It is almost crunch time for one of Singapore's most closely watched privatisation deals as SMRT shareholders count down to a meeting next Thursday that will pass judgment on the buyout offer by Temasek Holdings.
Most investment analysts have been supportive of the offer - $1.68 per share - that Temasek tabled in late July.
The offer is structured as a scheme of arrangement. Temasek needs more than 50 per cent of shareholders present in person or by proxy to vote "yes".
These shareholders will also have to hold at least 75 per cent of the value of total shares held by all at the meeting.
The meeting will be held at the Star Theatre in Buona Vista - which has a capacity of 5,000 - at 3.30pm.
The Straits Times understands that at least 2,000 have so far registered to attend the meeting, which will start immediately after an extraordinary general meeting at the same location where shareholders will vote on the sale of SMRT's train assets to the Government as part of the New Rail Financing Framework (NRFF). SMRT spokesman Patrick Nathan said "a large number" have submitted proxy forms for the scheme meeting.
Voting on two key issues
Q What is the shareholders' meeting on Thursday about?
A Shareholders are meeting to decide on two things. First, at 2.30pm, they will vote on resolutions pertaining to the New Rail Financing Framework (NRFF), which was finalised in July. They will be asked whether to approve the sale of SMRT's train and other operating assets to the Government for $1.06 billion, and the acceptance of the NRFF licence.
At 3.30pm, shareholders will vote on the privatisation of SMRT.
Q Why does Temasek want to take SMRT private?
A After the NRFF was finalised, some analysts said they had hoped that SMRT would get a better deal. SMRT will shoulder "significant risks and challenges" under the NRFF, said Temasek, which intends to let SMRT have greater flexibility to deal with an ageing network and network expansion plans as a private company.
Q What's in it for shareholders?
A Shareholders will not get any special dividends from the $1.06 billion asset sale.
But Temasek is offering them $1.68 in cash for each share they own as part of the privatisation offer.
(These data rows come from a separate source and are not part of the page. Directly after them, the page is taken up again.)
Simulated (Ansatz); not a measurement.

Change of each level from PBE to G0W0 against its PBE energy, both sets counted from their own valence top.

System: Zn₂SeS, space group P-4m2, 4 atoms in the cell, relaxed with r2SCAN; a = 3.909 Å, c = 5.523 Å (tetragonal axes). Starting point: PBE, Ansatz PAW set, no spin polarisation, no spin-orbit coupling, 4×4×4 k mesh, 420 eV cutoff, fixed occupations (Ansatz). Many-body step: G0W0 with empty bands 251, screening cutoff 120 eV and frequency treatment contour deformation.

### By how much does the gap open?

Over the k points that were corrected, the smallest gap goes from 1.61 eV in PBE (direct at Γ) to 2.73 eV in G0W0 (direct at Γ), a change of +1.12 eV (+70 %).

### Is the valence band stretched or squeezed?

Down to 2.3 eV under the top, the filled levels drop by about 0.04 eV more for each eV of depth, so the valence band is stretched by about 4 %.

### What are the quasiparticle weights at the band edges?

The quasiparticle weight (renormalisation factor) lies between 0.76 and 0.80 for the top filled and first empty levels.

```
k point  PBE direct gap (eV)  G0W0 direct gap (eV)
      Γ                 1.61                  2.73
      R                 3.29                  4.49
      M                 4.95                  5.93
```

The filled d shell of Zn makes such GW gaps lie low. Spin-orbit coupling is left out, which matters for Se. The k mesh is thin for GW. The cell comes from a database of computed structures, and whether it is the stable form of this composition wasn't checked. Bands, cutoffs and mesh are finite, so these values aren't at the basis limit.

Q What needs to happen for Temasek to take SMRT private?
A Two conditions must be met for the privatisation to be approved. More than 50 per cent of shareholders present at the meeting or voting by proxy (excluding Temasek, which is a 54 per cent shareholder) must vote yes.
The second condition is that, of all the shares voted, those voting yes must represent at least 75 per cent of the value of the total shares held by all at the meeting.
Q Might Temasek revise its offer?
A Temasek said it will not revise its offer price.
The deadline for lodging forms is 3.30pm on Tuesday.
SOLUTION TO ISSUES
I also see this deal somewhat in the light of national service. The company has had many issues maintaining its service quality, caught between delivering shareholder value and managing maintenance costs. To fix the issues, I think it needs to be moved from the market spotlight.
MR S.W. TAN, an investor with 2,000 MRT shares, who said he will accept the offer.
Investor S.W. Tan has owned 2,000 SMRT shares since its initial public offering in 2000.
"I am going to accept the offer. The offer is not spectacular but still decent and, for me, selling at $1.68 will be a net gain," Mr Tan said.
He added: "I also see this deal somewhat in the light of national service. The company has had many issues maintaining its service quality, caught between delivering shareholder value and managing maintenance costs. To fix the issues, I think it needs to be moved from the market spotlight."
Fellow investor H.P. Goh, who owns 1,000 shares, said: "I am likely to accept the offer. It is fair... given that the profitability of SMRT has weakened over recent years."
But some feel that the NRFF should be renegotiated so that SMRT shares fetch a higher value.
Activist investor Mano Sabnani said that Temasek's offer price is made lower by the 5 per cent Ebit (earnings before interest and taxes) margin cap on rail business, which is a mechanism attached to the NRFF.
He said the cap should not be applicable to the more lucrative non-fare segment of the rail business, such as income from shops and advertising spaces at stations.
He noted: "Five per cent is a fair return to pay a rail operator to run a safe and efficient rail system.
"But you should not take away its side income. It is a credit to SMRT that it created these exchanges, mini malls at stations, and these give a lot of income to it."
OCBC analyst Eugene Chua said investors should cash out, given SMRT's soft earnings outlook and a significant downside risk to its share price, which he assigned a fair value of $1.40.
DBS analyst Andy Sim said: "In our view, the offer price looks attractive vis-a-vis our target price of $1.28, taking into consideration the revised profitability outlook under the NRFF."